Azerbaijan Says 2,783 Soldiers Killed In Nagorno-Karabakh Fighting

Azerbaijan said Thursday that nearly 2,800 of its
soldiers were killed in recent fighting over Nagorno-Karabakh, the first
details it has released of military losses in weeks of clashes with Armenian
forces.
The defence ministry in Baku said in a statement
that "2,783 servicemen of the Azerbaijani armed forces were killed in the
patriotic war," adding that 100 more soldiers were missing.
Yerevan had earlier announced that 2,317 Armenian
troops died during the conflict, which also claimed the lives of at least 93
Azerbaijani and 50 Armenian civilians.
The ethnic Armenian enclave of Nagorno-Karabakh
broke away from Azerbaijan in a war in the early 1990s that left some 30,000
people dead and displaced many Azerbaijanis that used to live there.
Fresh clashes between Armenia and Azerbaijan broke
out in late September, persisting despite efforts by France, Russia and the
United States to broker ceasefires.
Armenia and Azerbaijan signed a Moscow-brokered
peace deal on November 9 after Baku's army overwhelmed separatist forces and
threatened to advance on Karabakh's main city Stepanakert.

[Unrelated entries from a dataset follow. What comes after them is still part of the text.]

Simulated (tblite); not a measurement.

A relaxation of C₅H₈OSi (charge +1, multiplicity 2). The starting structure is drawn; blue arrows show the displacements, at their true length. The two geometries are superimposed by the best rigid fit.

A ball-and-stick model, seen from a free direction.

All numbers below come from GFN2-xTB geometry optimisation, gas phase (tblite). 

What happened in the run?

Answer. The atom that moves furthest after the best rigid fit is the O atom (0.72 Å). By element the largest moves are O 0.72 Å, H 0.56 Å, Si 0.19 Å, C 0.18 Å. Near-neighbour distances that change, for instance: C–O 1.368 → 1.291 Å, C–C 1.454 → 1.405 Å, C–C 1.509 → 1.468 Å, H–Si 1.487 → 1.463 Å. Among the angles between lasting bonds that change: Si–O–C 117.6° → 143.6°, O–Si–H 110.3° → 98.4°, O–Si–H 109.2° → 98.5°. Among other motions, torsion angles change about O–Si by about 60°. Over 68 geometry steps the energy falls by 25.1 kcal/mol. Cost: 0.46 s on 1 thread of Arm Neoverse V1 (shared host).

Under the agreement, Armenia lost control of seven
districts that it seized around Karabakh during the 1990s war.
Nearly 2,000 Russian peacekeepers have deployed
between the two sides and along the Lachin corridor, a 60-kilometre (35-mile)
route through the district that connects Stepanakert to Armenia.
Up to 90,000 people -- some 60 percent of the
population -- fled the disputed Karabakh region during the fighting.